He is not alone. Many children who are now old men and women were fathered and left behind in Zimbabwe by Zambian immigrants after the completion of the Kariba Dam project. The sad story of Mr. Akande is just one of the many untold tales of Zambian descendants who can not trace their roots in Zambia.
HOW DID IT ALL START?
According to one of the oldest residents of Kariba town, Mr. Richard Siapundu, the Mahombekombe blocks were meant for men only and they were not expected to bring-in their wives and families because of their sizes. However, today, big families of five to eight occupy these same single rooms.
”People from different countries shared the Africa blocks. Most of these blocks were built by the companies that were operating that time for their workers. Any visitor in Kariba had to inform the compound officer and state the days they will be around,” he said.

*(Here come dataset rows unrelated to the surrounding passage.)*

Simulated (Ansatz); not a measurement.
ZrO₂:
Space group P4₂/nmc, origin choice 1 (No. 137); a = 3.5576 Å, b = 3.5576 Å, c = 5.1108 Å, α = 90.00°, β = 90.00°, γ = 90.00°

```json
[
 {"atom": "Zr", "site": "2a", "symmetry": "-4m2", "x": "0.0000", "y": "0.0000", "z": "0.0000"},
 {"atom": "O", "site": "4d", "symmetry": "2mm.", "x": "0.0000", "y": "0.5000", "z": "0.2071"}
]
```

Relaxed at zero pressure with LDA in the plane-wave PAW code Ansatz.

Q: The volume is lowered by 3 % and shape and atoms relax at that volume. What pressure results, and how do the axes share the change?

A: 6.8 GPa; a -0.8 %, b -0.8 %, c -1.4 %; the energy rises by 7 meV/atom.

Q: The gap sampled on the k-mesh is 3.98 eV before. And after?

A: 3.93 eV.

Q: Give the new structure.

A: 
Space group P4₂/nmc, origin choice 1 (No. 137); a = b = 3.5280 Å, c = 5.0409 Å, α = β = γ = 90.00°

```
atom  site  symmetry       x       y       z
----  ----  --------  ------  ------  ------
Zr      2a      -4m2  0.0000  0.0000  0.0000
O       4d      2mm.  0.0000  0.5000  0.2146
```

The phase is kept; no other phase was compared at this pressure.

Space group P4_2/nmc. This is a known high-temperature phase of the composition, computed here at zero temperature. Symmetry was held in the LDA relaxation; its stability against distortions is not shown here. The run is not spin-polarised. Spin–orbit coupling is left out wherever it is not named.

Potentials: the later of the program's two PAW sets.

”A certain white boss named Pearson, discovered that during month end, workers were missing work, because they would visit their wives back home. So to stop that, he came up with an idea. Every month end he would bring bus loads full of prostitutes from Karoi for the workers. So most of these people you find with Zambian names here, are children of prostitutes that were impregnated by Zambian men who were employed here during the construction of the damwall,” he said.
”People got all sorts of entertainment they could go fishing, traditional games and soccer. The children born out of wedlock attended Mahombekombe Primary and by that time it was called Kariba Africa school.
As to when and whether they will ever trace their relatives in Zambia, this still remains God’s heavily guarded secret.